14 October 2017Jonnie Peacock: Strictly Come Dancing is tougher than the Paralympics
Jonnie Peacock has won two Paralympic 100m gold medals and two world championships golds, but none of these achievements has been as stressful as performing on Strictly Come Dancing. “Just before the music starts my heart is going at a thousand beats a minute,” he says.
Is he more nervous than he was at London 2012? “Yeah! For a race you’ve got years to prepare, whereas this is like saying, ‘Right, we’ve got a Paralympic games, but you’ve never run before and you have two weeks to prepare for it.”
Before Strictly, Peacock, 24, the first contestant with a disability to appear on the show, restricted his dancing to occasional sallies after several drinks when he was pretty sure that no one would remember how he looked.
His right leg was amputated below the knee when he had meningitis as a five-year-old. His reluctance to dance at parties, however, was a lack of confidence rather than an inability to move freely. “It’s just more about being self-conscious and thinking, ‘I’m probably going to make a fool of myself.’ That’s quite an obstacle to overcome.”
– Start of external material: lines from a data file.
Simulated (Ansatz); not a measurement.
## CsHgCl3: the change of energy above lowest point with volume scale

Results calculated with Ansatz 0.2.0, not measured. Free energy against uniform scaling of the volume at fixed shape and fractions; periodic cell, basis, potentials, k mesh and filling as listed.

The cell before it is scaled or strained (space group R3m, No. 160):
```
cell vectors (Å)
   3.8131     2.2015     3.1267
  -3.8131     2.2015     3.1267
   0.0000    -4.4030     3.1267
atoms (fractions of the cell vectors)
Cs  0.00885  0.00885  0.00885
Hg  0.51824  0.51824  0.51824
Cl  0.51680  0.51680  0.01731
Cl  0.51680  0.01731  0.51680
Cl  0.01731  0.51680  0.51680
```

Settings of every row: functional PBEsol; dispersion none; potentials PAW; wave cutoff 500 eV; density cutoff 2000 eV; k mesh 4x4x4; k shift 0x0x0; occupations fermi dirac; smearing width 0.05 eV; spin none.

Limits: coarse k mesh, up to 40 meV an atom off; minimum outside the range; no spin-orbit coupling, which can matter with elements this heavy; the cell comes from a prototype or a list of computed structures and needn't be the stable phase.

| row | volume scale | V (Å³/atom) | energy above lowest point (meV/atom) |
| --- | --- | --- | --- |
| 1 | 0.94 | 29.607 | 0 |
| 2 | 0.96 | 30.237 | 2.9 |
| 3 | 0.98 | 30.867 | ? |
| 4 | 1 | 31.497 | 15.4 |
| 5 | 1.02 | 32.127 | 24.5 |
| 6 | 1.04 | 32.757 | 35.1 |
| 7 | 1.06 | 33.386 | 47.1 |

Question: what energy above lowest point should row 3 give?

He has acquitted himself well so far. He and his professional partner, Oti Mabuse, were seventh out of fourteen pairs last week, which should be good for his confidence before tonight’s fourth outing. As well as last Saturday’s more than passable paso doble, he has successfully negotiated the waltz and switched from his “day leg”, which fits a shoe, to a specially made version of his running blade, to give him enough bounce to jive. The BBC has kept a camera fixed on his joyfully weepy mother, Linda.
“She’s rather emotional,” Peacock says when we meet at a Leicester dance studio where he and Mabuse are practising. “It just gets so emotional sometimes because she wasn’t sure if she’d ever see me again. And then there was the first time she saw me walk, and then she got emotional the first time she saw me run, and obviously in London when she saw me win. And now she’s, like, ‘This is the first time I’ve seen you dance.’ So it’s again one of those things she never thought she’d see me do.”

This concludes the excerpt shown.